While model blending has become more common in recent years, there is still ongoing debate on its efficacy and, where it is used, how it should be done.
As RMS prepares to launch RMS(one), with its ability to run non-RMS models and blend results, the discussion around multi-modeling and blending “best practice” is even more relevant.
- If there are multiple accepted models or versions of the same model, how valid is it to blend different points of view?
- How can the results of such blending be used appropriately, and for what business purposes?
In two upcoming posts, my colleague Meghan Purdy will be exploring and discussing these issues. But before we can discuss best practices for blending, we need to take a step back: any model must be validated before it is used (either on its own or blended with other models) for business decisions. Users might assume that blending more models will always reduce model error, but that is not the case.
As noted by the 2011 report, Industry Good Practice for Catastrophe Modeling, “If the models represent risk poorly, then the use of multiple models can compound this risk or lead to a lesser understanding of uncertainty.”
Blending Model A with a poor model, such as Model B, won’t necessarily improve the accuracy of modeled losses
The fundamental starting point to model selection, including answering the question of whether to blend or not, is model validation: models must clear several hurdles before meriting consideration.
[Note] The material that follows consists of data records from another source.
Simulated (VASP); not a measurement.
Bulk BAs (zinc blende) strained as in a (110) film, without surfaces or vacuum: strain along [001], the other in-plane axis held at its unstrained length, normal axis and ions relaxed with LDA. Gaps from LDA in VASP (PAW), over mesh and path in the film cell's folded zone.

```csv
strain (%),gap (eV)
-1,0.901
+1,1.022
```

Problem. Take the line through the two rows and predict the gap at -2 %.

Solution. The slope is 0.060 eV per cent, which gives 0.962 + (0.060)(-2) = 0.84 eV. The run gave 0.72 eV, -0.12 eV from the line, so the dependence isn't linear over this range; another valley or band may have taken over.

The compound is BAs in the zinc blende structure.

- The first hurdle is that the model must be appropriate for the book of business, and for the company’s resources and materiality of risk. This initial validation is done to determine each model’s appropriateness for the business, and is a process that should preferably be owned by in-house experts. If outsourced to third parties, companies must still demonstrate active ownership and understanding of the process.
- The second hurdle involves validating against claims data and assessing how well the model can represent each line of business. Some models may require adjustments (to the model, or model output as a proxy) to, for example, match claims experience for a specific line, or reflect validated alternative research or scientific expertise.
- Finally, the expert user might then look at how much data was used to build the models, and the methodology and expertise used in the development of the model, in order to discern which might provide the most appropriate view of risk for that company to use.
Among the three major modeling companies’ models, it would not be surprising if some validate better than others.
After nearly 25 years of probabilistic catastrophe modeling, it remains the case that all models are not equal; very different results and output can arise from differences in:
- Historical data records (different lengths, different sources)
- Input data, for example the resolution of land use-land cover data, or elevation data
- Amounts and resolution of claims data for calibration
- Assumptions and modeling methodologies
- The use of proprietary research to address unique catastrophe modeling issues and parameters
For themselves and their regulator or rating agency, risk carriers must ensure that the individuals conducting this validation and selection work have the sufficient qualifications, knowledge, and expertise. Increasing scientific knowledge and expertise within the insurance industry is part of the solution, and reflects the industry’s increasing sophistication and resilience toward managing unexpected events—for example, in the face of record losses in 2011, a large proportion of which was outside the realm of catastrophe models.
There is no one-size-fits all “best” solution. But there is a best practice. Before blending models, companies must take a scientifically driven approach to assessing the available models’ validity and appropriateness for use, before deciding if blending could be right for them.